I caught “The Martian” over the weekend, in a well-packed theater, and while I found it a reasonably entertaining fusion of, say, “Castaway” and “Apollo 13,” I wasn’t blown away by it. I’m still mentally processing why that was. Ridley Scott knows his way around a movie, of course, and Matt Damon did a good job breathing life into his role, but I’m not sure if it was the source material itself that was perhaps somewhat lacking, but it didn’t dazzle me.
There were a lot of decent actors in it, decently acting, a lot of disco music through it, but maybe that was part of what bothered me — there were several running jokes in it that kept being run with, to the point where, for me, it was like “Yes, I get it. Commander Lewis loves disco. I got it.” Sean Bean was sort of inexplicably present in it as a mission commander, but without much to do beyond grimacing craggily and being part of a “Lord of the Rings” gag at one point within it that I found mildly entertaining.
The setting of Mars itself was fairly well done, but there was just something missing in it for me that had me finding it entertaining without being fully compelling. I think maybe because I had no doubt that the hero would, in fact, be rescued, there was a lack of drama for me, there. Also perhaps the “world is watching” kind of vibe took the story away from Damon’s survival plight and pushed it worldwide, which diminished his particular story in favor of that larger narrative.
Things I liked about it: it was definitely full of science and math, and that was nice to see, in a cultural sense, as we watch America slide on those fronts. There was no way the hero (or anybody else) was going to be able to pray his way out of his situation; only science could save him, from start to finish. It’s nice to see that unabashedly present in a mainstream cinematic release.
The curious emphasis on the Chinese at a key point was sort of jarring — it made me think there was some adroit marketing in place, throwing some thing in there in hopes of having international success by tipping the hat to the Chinese (as the future world superpower, there’s perhaps a sense of a torch being passed from America to them, including through NASA, at least in this movie).
While the story is fashioned as a science fiction story, it’s more science fiction than Science Fiction, in a way. It’s a fictional story with science in it, versus being a SF story. And it’s interesting how we’ve slid as a species in our dreams of the stars that the grand vistas of space give way to a survival narrative on a nearby planet.

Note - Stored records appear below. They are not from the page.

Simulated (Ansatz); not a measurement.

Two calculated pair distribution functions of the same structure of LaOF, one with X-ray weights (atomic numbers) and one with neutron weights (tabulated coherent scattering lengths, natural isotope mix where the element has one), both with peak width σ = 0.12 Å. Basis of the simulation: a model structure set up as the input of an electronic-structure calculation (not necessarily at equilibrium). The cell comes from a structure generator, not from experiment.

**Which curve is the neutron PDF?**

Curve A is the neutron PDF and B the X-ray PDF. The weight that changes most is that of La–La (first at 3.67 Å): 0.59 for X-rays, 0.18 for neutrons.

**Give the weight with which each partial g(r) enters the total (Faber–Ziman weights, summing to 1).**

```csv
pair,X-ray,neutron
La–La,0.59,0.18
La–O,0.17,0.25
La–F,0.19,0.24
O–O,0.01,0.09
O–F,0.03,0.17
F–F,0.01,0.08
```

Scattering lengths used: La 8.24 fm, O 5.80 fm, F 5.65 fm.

“Apollo 13” compelled because it was about a real situation that was unbelievably tense. “Castaway” worked (perhaps to a lesser extent) because of the very close focus on the Tom Hanks character, that sense of marooning and his incredible loneliness. By fusing the two concepts into one, however, “The Martian” loses some key elements of its source material, and while it exuberantly cruises through its plot, it didn’t quite nail it for me.
I liked it, but wasn’t blown away by it. I wanted to like it more than I actually did. Some movies I see, I’m happy to see again and again; “The Martian” is one I saw, and only need to see once.